It is not improbable that rumors of the advent of a strange and mysterious race should have spread gradually among the Indian tribes along the great table-land of the Cordilleras, and should have shaken the hearts of the stoutest warriors with feelings of undefined dread, as of some impending calamity. In this state of mind, it was natural that physical convulsions, to which that volcanic country is peculiarly subject, should have made an unwonted impression on their minds; and that the phenomena, which might have been regarded only as extraordinary, in the usual seasons of political security, should now be interpreted by the superstitious soothsayer as the handwriting on the heavens, by which the God of the Incas proclaimed the approaching downfall of their empire.

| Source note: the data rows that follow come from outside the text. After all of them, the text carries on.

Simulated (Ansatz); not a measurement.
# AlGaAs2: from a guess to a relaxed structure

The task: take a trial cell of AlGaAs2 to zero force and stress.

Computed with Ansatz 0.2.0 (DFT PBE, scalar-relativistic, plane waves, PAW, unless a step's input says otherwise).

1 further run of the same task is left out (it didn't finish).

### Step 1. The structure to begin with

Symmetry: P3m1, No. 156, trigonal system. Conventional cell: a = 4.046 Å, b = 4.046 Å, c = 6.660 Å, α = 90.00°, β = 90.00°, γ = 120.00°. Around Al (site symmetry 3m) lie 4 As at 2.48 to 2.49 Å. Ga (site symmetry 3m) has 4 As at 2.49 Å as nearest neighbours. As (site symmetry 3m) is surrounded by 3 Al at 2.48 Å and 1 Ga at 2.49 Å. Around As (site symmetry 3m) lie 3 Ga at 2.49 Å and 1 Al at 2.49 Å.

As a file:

Huayna Capac had, as usual with the Peruvian princes, a multitude of concubines, by whom he left a numerous posterity. The heir to the crown, the son of his lawful wife and sister, was named Huascar.3 At the period of the history at which we are now arrived, he was about thirty years of age. Next to the heir-apparent, by another wife, a cousin of the monarch's, came Manco Capac, a young prince who will occupy an important place in our subsequent story. But the best-beloved of the Inca's children was Atahuallpa. His mother was the daughter of the last Scyri of Quito, who had died of grief, it was said, not long after the subversion of his kingdom by Huayna Capac. The princess was beautiful, and the Inca, whether to gratify his passion, or, as the Peruvians say, willing to make amends for the ruin of her parents, received her among his concubines. The historians of Quito assert that she was his lawful wife; but this dignity, according to the usages of the empire, was reserved for maidens of the Inca blood.